Data citation and referencing
Last talk of the day from Kevin Ashley (from the Digital Curation Centre) – he says if you don’t know what data citation is now, he hopes he will be able to tell you why you should care about it and why it will be important in the future.
Kevin mentioning the DCC Curation Lifecycle Model – but today’s talk is focussing only on one aspect – Access, Use and Reuse.
So – why should we care about data citation? Kevin giving example of paper on LIDAR and RADAR images of ice clouds – in paper, only images – not the data used to create those images. Kevin showing how data can be misrepresented – showing graphs that don’t start at zero on one scale can lead to misleading conclusions.
So – data behind graphs can be very important. Kevin says that data used to support statements in publication should be as accessible as the publication – so statements and findings can be examined and challenged.
Kevin showing how you can misrepresent data – e.g. by taking a subset of results (that happen to favour a particular conclusion) – the data published is not always (all of) the data collected. Kevin mentioning a few texts on this – and my favourite that I was googling as he spoke ‘How to Lie with Statistics’ by Darrell Huff
Kevin giving example of studying Biodiversity – requires many different data sources, some of which won’t be published, some of which won’t have been compiled through academic research…
All of these issues mean we really ought to care about data citation.
‘Data is Different’. With traditional bibliographic resources it has basically come from a ‘print’ paradigm – i.e. ‘published’ – we’ve moved online with many of these resources, but still fundamentally the same – you ‘publish’ something and then you cite it.
However, a data set may be being added to on a continuing basis – a telescope maybe collecting more and more data all the time. What you cite now may be different by tomorrow (Kevin draws parallel to citing web resources like blogs)

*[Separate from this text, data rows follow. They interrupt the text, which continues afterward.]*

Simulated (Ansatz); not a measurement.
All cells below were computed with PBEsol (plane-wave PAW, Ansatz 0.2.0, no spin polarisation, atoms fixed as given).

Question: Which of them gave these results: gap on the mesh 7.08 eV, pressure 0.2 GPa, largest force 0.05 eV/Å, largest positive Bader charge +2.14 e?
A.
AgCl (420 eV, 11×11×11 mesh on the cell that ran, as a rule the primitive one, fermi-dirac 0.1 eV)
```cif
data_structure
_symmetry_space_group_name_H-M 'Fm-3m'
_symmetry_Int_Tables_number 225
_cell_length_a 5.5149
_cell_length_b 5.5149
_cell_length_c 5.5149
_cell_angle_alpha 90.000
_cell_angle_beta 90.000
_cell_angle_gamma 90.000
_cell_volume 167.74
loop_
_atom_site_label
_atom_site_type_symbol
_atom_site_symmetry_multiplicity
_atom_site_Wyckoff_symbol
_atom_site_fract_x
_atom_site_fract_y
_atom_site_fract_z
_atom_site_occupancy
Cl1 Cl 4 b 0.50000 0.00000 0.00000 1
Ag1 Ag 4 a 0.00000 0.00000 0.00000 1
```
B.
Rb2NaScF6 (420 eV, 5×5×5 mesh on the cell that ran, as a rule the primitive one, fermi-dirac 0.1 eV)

So – approaches to dealing with this:
- Giving data digital object identifiers (e.g. datacite)
- Capturing data subsets at a point of publication
- Freezing those subsets somewhere
- Publication led
These works well in certain areas
Approaches 2:
- Dataverse (thedata.org) – submit your data, get a checksum (so you can check if it has changed since publication) and citation and publish
- Ebank/ecrystals – harvest, stor, cite
- DataCite – working at national level with libraries and data centers
However, data changes and can be very very big: – can be changing by the second, and be petabytes in size. If you take a ‘publication’ approach – it may not be apparent that four different references to subsets of data are actually all part of the same dataset.
One way of dealing with ‘big data’ issue – rather than making copies – keep change records – create reference mechanises that allow reference to a specific change point – Kevin mentioning Memento as a possible model for this.
Another alternative is using ‘annotation’ rather than citations. When data sources have many (thousands) of contributors instead of citing data sources in publications, annotate data sources with publications. Example of ‘Mondrian’ approach where blocks of colour are assigned based on what types of annotation there are for different parts of the dataset. Turns data set into something that can be challenged in itself…
Kevin mentioning Buneman’s desiderata (see http://homepages.inf.ed.ac.uk/opb/homepagefiles/harmarnew.pdf)
Kevin concerned that the tools we have now aren’t quite ready for the challenges of data citation.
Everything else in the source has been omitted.